Tie timing also influenced performance. Later ties were linked to higher point totals, with both tie quarter (p = 0.00022) and tie minutes remaining (p < 0.0001) emerging as significant predictors of points scored. Fouls were also affected by tie timing: later tie quarters were associated with more fouls (p = 0.045), and tie minutes remaining showed a marginally significant positive effect (p = 0.064). Tie timing did not significantly affect FG%, turnovers, or timeout use once other factors were accounted for.
League did not show significant independent effects on any of the metrics in these models. This suggests that once team role and tie timing were controlled, comeback aftermath patterns looked broadly similar across NBA and WNBA games. Altogether, the models point to team role and tie timing as the primary drivers of aftermath performance differences.
The qualitative analysis revealed consistent asymmetry in media
framing of comebacks. Across both NBA and WNBA coverage, CBTs were far
more associated with psychological and aftermath-related codes,
especially performance outcomes, resilience, and team cohesion, while
opponent teams were rarely described in psychological terms, resulting
in too little variance for some models to predict anything. The most
common code was c_aft_perf_outcome_lang, showing a focus on
what happened rather than why. Differences across media outlets were
subtle. NYT Athletic emphasized performance outcomes more, and Sports
Illustrated highlighted team-based themes, but these patterns were not
statistically significant once snippet count was controlled for.
Gendered language was absent, and WNBA games generally received shorter,
less detailed coverage. While NBA articles contained more comeback team
codes in absolute terms, league-level differences did not reach
significance, and opponent narratives were sparse throughout.
The quantitative analyses highlight that CBTs consistently outperformed their opponents in the immediate aftermath of tying the game, particularly in scoring, field goal efficiency, and ball control. While both NBA and WNBA CBTs averaged higher points than their opponents, NBA comebacks showed larger gaps in shooting accuracy and points differential, although these league-level differences were not statistically significant in this sample. The timing of the tie also played a role: later ties within a quarter were linked to more points scored and, to a lesser extent, more fouls. Tie quarter influenced timeout use, with later quarters seeing increased reliance on timeouts. Overall, these patterns support the idea that CBTs seized and maintained momentum following a tie, with relatively consistent performance patterns across leagues.

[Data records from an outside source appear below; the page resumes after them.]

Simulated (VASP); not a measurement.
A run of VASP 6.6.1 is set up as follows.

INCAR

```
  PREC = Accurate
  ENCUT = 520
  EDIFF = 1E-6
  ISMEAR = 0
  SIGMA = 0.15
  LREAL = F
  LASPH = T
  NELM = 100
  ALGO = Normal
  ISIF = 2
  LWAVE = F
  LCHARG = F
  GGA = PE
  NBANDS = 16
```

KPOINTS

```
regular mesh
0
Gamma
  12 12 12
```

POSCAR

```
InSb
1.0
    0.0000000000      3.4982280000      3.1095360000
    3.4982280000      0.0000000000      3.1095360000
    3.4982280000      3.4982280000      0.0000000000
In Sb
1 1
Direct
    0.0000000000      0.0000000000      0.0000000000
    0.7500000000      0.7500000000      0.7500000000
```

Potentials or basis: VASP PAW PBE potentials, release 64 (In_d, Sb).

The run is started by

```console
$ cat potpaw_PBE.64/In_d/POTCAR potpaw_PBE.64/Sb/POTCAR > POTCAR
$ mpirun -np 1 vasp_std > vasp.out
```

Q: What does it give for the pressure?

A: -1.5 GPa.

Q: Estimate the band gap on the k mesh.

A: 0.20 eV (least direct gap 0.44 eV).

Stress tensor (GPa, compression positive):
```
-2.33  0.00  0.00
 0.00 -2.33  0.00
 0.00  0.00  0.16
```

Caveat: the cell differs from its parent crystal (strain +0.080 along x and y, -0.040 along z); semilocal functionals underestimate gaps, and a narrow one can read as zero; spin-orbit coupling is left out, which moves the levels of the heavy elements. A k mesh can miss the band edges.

Together, the qualitative and quantitative analyses paint a pretty picture of how comeback performances are both played and perceived. The qualitative data show that media narratives overwhelmingly focus on comeback teams, emphasizing their resilience, cohesion, and outcomes, while opponents receive minimal psychological framing. This mirrors the quantitative findings, where CBTs consistently outperformed their opponents in key metrics such as points scored, shooting efficiency, and turnovers, especially in the immediate aftermath of tying the game. Media emphasis on what happened, rather than why, aligns with the clear statistical evidence of comeback team dominance in this critical window. Although league-level narrative and performance differences were modest and not statistically significant, NBA comebacks tended to feature larger performance gaps, which may help explain why NBA narratives leaned more heavily on psychological strength and momentum. The role of tie timing, with later ties linked to higher scoring and greater reliance on timeouts, also complements the media’s focus on decisive moments that shift the game’s trajectory. In sum, both the media framing and the game data point toward CBTs as the central agents of control and success in these pivotal moments.
This study has several limitations that should be considered when interpreting the results. First, the sample size was small, comprising only 12 comeback games, which limits statistical power and the generalizability of findings. The analysis focused solely on successful comebacks where the comeback team tied the score and ultimately won the game. As a result, the study does not account for teams that mounted comebacks but went on to lose, limiting our ability to understand the full range of comeback dynamics and how media narratives might differ in those cases. Similarly, the qualitative data set was shaped by the availability and length of media coverage, with WNBA games receiving fewer and shorter articles, which constrained the volume and diversity of narrative data. The absence of gendered language and sparse opponent-focused codes may reflect both genuine shifts in reporting practices and limitations in the codebook’s ability to capture more subtle or implicit framing. Additionally, manual data collection from play-by-play logs, while thorough, introduces potential for human error. Lastly, the six-minute aftermath window, while useful for isolating immediate performance shifts, may not fully capture longer-term dynamics that contribute to comeback success or media storytelling.
The data highlights consistent advantages for CBTs in the immediate aftermath of a tie, particularly in scoring, efficiency, and ball control. Media narratives reflected and often emphasized these successes, but gave little attention to the psychology or performance of opponents. The absence of comeback attempts that ultimately failed represents an avenue for future research, as understanding both successful and unsuccessful comebacks could offer a more complete picture of momentum, resilience, and media framing in high-stakes competition.